Friday, Nov. 22, 1968
Shutdown at S.F. State
Long one of the outstanding members of California's 18-campus state-college system, San Francisco State has lately been foundering in disorder. Violence began last November when Black Students Union members wrecked the offices of the student paper and beat several staffers for printing what the blacks called racial slurs. Tension increased when demands for immediate reinstatement of five B.S.U. rioters were refused. Students held a sit-in at the administration building. In an embarrassing televised inquisition, the trustees interrogated the college's president, John Summerskill. Not long afterwards Summerskill resigned in disgust, forced out after just 21 months in office.
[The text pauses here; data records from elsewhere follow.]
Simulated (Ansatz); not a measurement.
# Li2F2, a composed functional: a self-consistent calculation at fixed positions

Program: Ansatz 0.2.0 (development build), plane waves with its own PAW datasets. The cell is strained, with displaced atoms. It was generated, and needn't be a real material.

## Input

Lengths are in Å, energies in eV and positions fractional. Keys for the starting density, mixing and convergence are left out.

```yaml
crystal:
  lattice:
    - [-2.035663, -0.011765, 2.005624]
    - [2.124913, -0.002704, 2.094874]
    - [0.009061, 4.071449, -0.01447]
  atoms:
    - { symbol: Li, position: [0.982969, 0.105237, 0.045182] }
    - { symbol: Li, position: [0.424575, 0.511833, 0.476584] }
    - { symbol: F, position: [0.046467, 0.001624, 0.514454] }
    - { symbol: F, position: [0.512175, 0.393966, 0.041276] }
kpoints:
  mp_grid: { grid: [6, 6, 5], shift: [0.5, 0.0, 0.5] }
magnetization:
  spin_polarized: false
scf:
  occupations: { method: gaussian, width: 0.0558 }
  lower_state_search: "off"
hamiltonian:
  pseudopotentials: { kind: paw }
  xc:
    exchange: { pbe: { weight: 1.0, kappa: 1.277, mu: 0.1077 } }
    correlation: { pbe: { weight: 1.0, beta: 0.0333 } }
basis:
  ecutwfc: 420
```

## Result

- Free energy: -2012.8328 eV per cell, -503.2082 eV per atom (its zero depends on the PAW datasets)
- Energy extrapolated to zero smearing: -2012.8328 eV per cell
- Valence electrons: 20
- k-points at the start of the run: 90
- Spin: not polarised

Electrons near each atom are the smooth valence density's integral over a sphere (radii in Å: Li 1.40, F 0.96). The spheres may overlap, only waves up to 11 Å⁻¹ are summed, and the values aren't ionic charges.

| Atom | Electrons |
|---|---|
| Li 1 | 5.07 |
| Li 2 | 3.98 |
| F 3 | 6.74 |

Last week, under the pressure of still another wave of disturbances, the new president, Robert R. Smith, former dean at S.F. State, had to close the college down completely. The new demonstrations by B.S.U. members and the local chapter of the Students for a Democratic Society were stirred up by the suspension of George Murray, 22, a part-time teacher and graduate student who is also minister of education for the Black Panthers. All 800 blacks at S.F. State are counted as members by the B.S.U., whether the students concerned agree or not. And the disruptive B.S.U. tactics, designed to force the administration to build up minority enrollment and black studies programs, annoy many of the 16,300 white students, who want only to complete their education.
Last month, Murray urged students at Fresno State College to ''kill all the slave masters," among whom he later counted President Johnson, Chief Justice Warren and Governor Reagan. A few days afterward he told students at S.F. State to bring guns on the campus for "self-defense."
After that, State College Chancellor Glenn S. Dumke ordered President Smith to suspend Murray. Earlier, Smith had refused a similar request from the trustees, but now he had no choice. Black militants responded by calling a student strike that quickly spawned hit-and-run raids on campus buildings. Labs were ransacked and equipment ruined. Minor fires were set and a stink bomb was thrown into a library reading room.
The San Francisco tactical police squad, which had been called in to clear the campus during earlier disorders, was summoned again. A faculty meeting, convened to decide whether or not the faculty should join the strike, voted instead to demand the resignation of Chancellor Dumke for having ordered Murray's suspension. Many faculty members felt that Murray's provocations were intolerable and that he purposely sought suspension in order to rally support for earlier B.S.U. demands. But they resented Dumke's intervention in college affairs even more. The faculty also voted for a "suspension of instruction," and within an hour, savage new outbreaks of violence between students and police forced President Smith to close down his college.